For over a decade, Cap protected the cyborgs under his command from every danger. Until he meets an insurgent, whose scent wreaks havoc on his control. She calls him Aren and insists she knows him. But she’s wrong. He has no past, no present, no future—only orders he’s programmed to complete.
Forced together, Marisol and Cap can’t resist the passion that keeps building between them. With time running out, Marisol must use her computer skills to restore Aren’s memories or Cap will kill all subversives on the planet—starting with her.
Review of The Scent of Memory
Four years after Race to Redemption was published, Shari Elder has released the second book in the Green Rising series. Since book 1 made good impression, I was very happy to read The Scent of Memory.
There are quite a few differences between the books. We go from a desert world to a frozen tundra appropriately named Nordika. Instead of storm racing, the sport is dog mushing. And the cast of characters is mostly different. Hacker Marisol and cyborg Cap are both fierce personalities, bent on doing what they consider is the right thing. Getting the right thing for both of them to align will be the challenge.
What carries over from the first book are the bad guys and the conflict between the privileged corrupt rich and poverty stricken poor. One of the things I liked about this book is that the government of Nordika, personified by governor Luke de Graaf, really does have the best interests of the people in mind. Even if it sometimes means bowing to superior, not-so-sympathetic forces.
Here’s the thing about hacking being a key defensive/offensive weapon. It is low on action. As a hacker, Marisol seems to be able to get at anything she sets her mind to. While this seems a little unbelievable, ultimately it was a critical part of the plot. However, hacking is not all that interesting to read about. So instead of focusing on that kind of action, the relationship between Marisol and Cap takes center stage. Because, ultimately that relationship will become just as critical as Marisol’s hacking ability and Cap’s cyborg talents.

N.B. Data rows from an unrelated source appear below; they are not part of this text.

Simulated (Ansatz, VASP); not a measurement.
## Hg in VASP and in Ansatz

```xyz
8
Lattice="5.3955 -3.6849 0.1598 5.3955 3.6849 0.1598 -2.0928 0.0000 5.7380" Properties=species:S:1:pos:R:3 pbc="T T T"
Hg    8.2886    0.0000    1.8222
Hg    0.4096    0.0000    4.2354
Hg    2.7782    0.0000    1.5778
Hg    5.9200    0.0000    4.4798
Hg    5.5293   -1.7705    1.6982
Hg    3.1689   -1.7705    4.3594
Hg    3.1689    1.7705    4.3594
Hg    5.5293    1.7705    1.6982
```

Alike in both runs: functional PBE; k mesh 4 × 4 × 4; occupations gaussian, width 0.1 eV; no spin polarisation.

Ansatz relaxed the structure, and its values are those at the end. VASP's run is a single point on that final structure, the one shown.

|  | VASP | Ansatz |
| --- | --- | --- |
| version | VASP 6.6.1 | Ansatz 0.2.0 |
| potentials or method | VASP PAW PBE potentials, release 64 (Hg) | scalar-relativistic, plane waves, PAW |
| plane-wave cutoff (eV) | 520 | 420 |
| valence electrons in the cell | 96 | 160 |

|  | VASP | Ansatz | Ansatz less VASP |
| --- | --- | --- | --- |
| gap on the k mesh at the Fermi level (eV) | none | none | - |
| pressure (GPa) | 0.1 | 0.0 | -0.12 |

I would have liked to get to know Aren (who became Cap) a little better. At least that is what I first thought. Cap is not Aren. Cap is Cap. A cyborg who hasn’t been around all that long. So maybe the reader is not supposed to know more about Aren. Like Marisol, we need to figure out Cap.
I liked Ariana, Marisol’s daughter. Ariana a) is cute and b) she humanizes Marisol. The cute kid is almost never out of place in a serious story.
Thanks to the author who provided a copy of her book in exchange for my honest review.